Artist – Stark Sands and the Punch Brothers (originally written and sung by Tom Paxton)
Album – Inside Llewyn Davis (Original Soundtrack Recording)
Year – 2013
Genre – Folk
Movies that center around music are usually a tricky thing to master in terms of a truly great soundtrack. These films usually tend to have mediocre soundtracks that seem to be forgettable. However, the Coen Brothers are one one team that know how to craft wonderful films and downright astounding soundtracks. Their soundtrack to “Oh Brother Where Art Thou?” was one of the most lauded soundtracks in history, and is almost singlehandedly responsible for bringing bluegrass back into the modern ear. With the soundtrack to “Inside Llewyn Davis,” the Coens are attempting the same feat, only with the folk renaissance of the 1960’s. The result is one of the best soundtracks I’ve heard for some time, and “The Last Thing on My Mind” is the crown jewel.

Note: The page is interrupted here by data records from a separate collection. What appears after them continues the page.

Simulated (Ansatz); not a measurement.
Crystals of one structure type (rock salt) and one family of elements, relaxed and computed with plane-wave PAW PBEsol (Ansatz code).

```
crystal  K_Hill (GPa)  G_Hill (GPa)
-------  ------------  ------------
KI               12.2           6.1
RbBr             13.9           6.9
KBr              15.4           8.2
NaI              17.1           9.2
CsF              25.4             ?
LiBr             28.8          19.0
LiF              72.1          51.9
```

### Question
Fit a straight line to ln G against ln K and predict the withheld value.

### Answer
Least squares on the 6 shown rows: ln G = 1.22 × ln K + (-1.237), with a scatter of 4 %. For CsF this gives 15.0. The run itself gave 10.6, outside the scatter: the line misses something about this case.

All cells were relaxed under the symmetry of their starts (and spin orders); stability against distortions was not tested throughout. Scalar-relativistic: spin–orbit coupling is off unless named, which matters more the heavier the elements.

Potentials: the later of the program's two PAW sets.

Originally by Tom Paxton, this song catches your ear immediately. The guitar is rich and deep, and the chord progression is one we all know, but one that’s beautiful all the same. The finger picked intro that leads into strumming is a nice choice, and shows off the nature of what’s to come. Despite the natural tendency towards rough voices in the folk movement, a clean and emotive voice like the voice of Broadway star Stark Sands absolutely is what a song like this needs. He sings in the vein of a singer like John Denver, with a straight voice that just curves around every note so perfectly.
From the moment Sands begins, his voice just reverberates through your head. The sorrowful and lonely melody is handled amazingly by his style. The lows are rich, and the highs are passionate. It’s an emotional roller coaster to listen to, but his voice is so crystal clear that he gives you shivers. That’s what Broadway training gives back I suppose!
If you think the verses sound great, then just wait until the chorus. Sands will knock you flat on you ass with how well he brings the emotion of the song out in his voice. Also, this is a good time to mention the instrumentation of the whole song. The Punch Brothers, led by mandolin whiz Chris Thile, provide the bluegrass/folk band backing. The singing is good, but when you combine it with fiddle, mandolin, string bass, banjo, and that oh so sweet guitar, you have astronomically good results.
Let’s talk about Paxton’s lyrics for a bit. The woeful verses perfectly capture the nature of a lost love, albeit in that way that only folk writing can accomplish. It’s that raw lamenting way that captivates you, and it perfectly shows the nature of a man in shock and pain after realizing his mistakes. He yearns for the one he loves, and you can feel it in the words, the music, and especially in Sands’ voice. Then there’s this chorus, which takes the writing factor to new heights:
Are you going away with no word of farewell
Will there be not a trace left behind
Well, I could’ve loved you better, I didn’t mean to be unkind
You know that was the last thing on my mind
It’s a man at his most vulnerable. A man who knows what he’s done wrong, but who is still kind at heart and who would give his soul, his life to have those moments back. It’s chill inducing, and though it’s an older song, it’s a song that still touches me when I hear words like that. Cherish love with every ounce of kindness in you, or one day it’ll be gone with “not a trace left behind.”
I’m kind of obsessed with this song right now, and I hope after hearing it you are too. It’s simply a beautiful cover and one that takes the message and sound of the original and does exactly what the Coen Brothers intended; brings it to the modern ear with a fresh sound so that folk music can be appreciated once again.